Presented by K Pullo, Jan. 21, 2005
The making of a PERPETUAL MOTION MACHINE has always been a fantastic dream. There are many attempts along history, but always the same ending: PERPETUAL MOTION continues being a legend.
On another hand, the amazing properties of magnetic materials have always astonished boys and intuitive men. They can see a mysterious secret inside these materials. I think these properties are not being used properly enough yet...
Here is the last attempt.
Some time ago I found a fantastic program called FEMM: http://femm.berlios.de/ This program makes analysis of all parameter types on magnetic systems, so I decided to analyze all the configurations of magnetic systems in the JLN LABS magnetic motors research.
I found that some systems definitively didn\'t work, others were difficult to repeat, and a few others contained good ideas.
Then I found the Stewart Harris TOMI theory: www.fortunecity.com/greenfield/bp/16/magnetic.htm
Then, I decided to analyze the system, and see the force profile on the MOVING MAGNET:
Let\'s begin with the picture below:
The MOVING MAGNET is 12 x 3 cms. The picture shows us the scheme of forces the MOVING MAGNET will suffer:
1 - As the MOVING MAGNET approaches, it feels a greater opposition force.
2 - Once the MOVING MAGNET is near the STATOR MAGNET, this opposition force decreases.
3 - While the MOVING MAGNET moves between the STATOR MAGNET, the force changes and impulses the MOVING MAGNET to the middle part of the STATOR MAGNET.
4 - Then, the impulse force goes decreasing, and near the end of STATOR MAGNET, it turns to opposite force again.
5 - This force goes decreasing too as the MOVING MAGNET goes far away from the STATOR MAGNET.
We\'ve got three regions of forces, and two interesting points:
1 - Low repulsion force as the MOVING MAGNET approaches, on a large region before the STATOR MAGNET.
2 - An equilibrium point, where the MOVING MAGNET can approach or move away from the STATOR MAGNET.
3 - An IMPULSE REGION, similar to the length of the STATOR MAGNET (THIS REGION WILL BECOME VERY IMPORTANT).
4 - A lock point, where the forces of impulse and repulsion are equal (that\'s what I call a \'hole\').
5 - A long opposition region as the MOVING MAGNET moves away from the STATOR MAGNET.

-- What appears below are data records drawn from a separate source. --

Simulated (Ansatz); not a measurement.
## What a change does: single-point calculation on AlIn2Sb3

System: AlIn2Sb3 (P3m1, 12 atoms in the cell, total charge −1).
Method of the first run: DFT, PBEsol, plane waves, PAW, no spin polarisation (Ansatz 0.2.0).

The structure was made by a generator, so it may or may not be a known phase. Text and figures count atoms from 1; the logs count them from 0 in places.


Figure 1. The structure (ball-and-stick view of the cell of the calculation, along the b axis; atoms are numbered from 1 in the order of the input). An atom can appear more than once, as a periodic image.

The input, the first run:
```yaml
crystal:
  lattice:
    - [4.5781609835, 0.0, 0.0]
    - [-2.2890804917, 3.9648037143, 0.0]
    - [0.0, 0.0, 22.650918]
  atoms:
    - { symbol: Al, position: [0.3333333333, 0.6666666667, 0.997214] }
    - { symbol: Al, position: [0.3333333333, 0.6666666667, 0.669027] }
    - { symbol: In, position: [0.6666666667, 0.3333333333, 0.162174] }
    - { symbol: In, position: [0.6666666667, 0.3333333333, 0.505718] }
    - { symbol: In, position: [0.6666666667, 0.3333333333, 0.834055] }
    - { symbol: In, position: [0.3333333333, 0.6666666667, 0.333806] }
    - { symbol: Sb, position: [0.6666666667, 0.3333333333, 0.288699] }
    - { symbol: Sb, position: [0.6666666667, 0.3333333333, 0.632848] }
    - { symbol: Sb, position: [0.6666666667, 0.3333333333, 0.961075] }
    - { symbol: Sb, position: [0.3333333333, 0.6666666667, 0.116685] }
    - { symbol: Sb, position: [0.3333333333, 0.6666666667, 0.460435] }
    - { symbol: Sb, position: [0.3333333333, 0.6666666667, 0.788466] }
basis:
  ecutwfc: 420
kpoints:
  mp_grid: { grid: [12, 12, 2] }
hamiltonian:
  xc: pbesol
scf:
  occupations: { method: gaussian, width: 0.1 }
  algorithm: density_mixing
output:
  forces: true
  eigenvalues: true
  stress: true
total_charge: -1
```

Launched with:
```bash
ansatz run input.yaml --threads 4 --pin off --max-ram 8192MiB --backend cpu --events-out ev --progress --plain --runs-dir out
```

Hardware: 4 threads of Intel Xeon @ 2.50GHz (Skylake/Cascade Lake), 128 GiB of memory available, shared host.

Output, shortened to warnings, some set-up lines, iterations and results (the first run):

Now, I compare these forces with the forces obtained with the Stewart Harris TOMI TRACK:
Then, looking at the results, the only effect I see when I simulate the TOMI TRACK system is a \'relaxation\' of the forces along the X axis. It doesn\'t matter how long the cut magnet is, the effect is always the same. The IMPULSE REGION increases and the force amplitude decreases, but the graphical output is similar. You can see it here:
The force\'s magnitude decreases, and the spatial positions of equilibrium and lock points move away from the STATOR MAGNET, so the impulse force region becomes longer. The TOMI configuration gave me the idea of making the STATOR MAGNET smaller to get a maximum \'relaxation\' effect.
I don\'t know if there is another \'real\' effect I can\'t see.
But there is no strange theory from here to the end, all the following data are based on classical magnetism!
I probed with 6x1 cm STATOR MAGNET:
Now, we\'ve got a good STATOR MAGNET, that impulses the MOVING MAGNET 5 cm before, and 4 cm after the poles. You can see the comparison between different STATOR MAGNETS dimensions and forms:
We present a system to get an unidirectional magnetic force on a MOVING MAGNET with no back opposition at any moment from a combination of STATOR MAGNETS on a TRACK... and this TRACK can be a closed loop too!
The system is presented on the next diagram:
The materials and physical dimensions used to do the simulation are presented below:
This doesn\'t mean that another configuration doesn\'t work better, but THIS ONE DOES!
Usually, the MOVING MAGNET goes only to the lock point of the orthogonal STATOR MAGNET, where the forces of one side and the other one are equal and opposite. The MOVING MAGNET finds a \'hole\' and we can\'t move it without applying external energy. Also, remember the opposition when the MOVING MAGNET approaches.
As we saw before, each STATOR MAGNET has an IMPULSE REGION that is bigger than the STATOR MAGNET itself. Now, making a TRACK of such STATOR MAGNETS, the MOVING MAGNET can pass from one STATOR to another.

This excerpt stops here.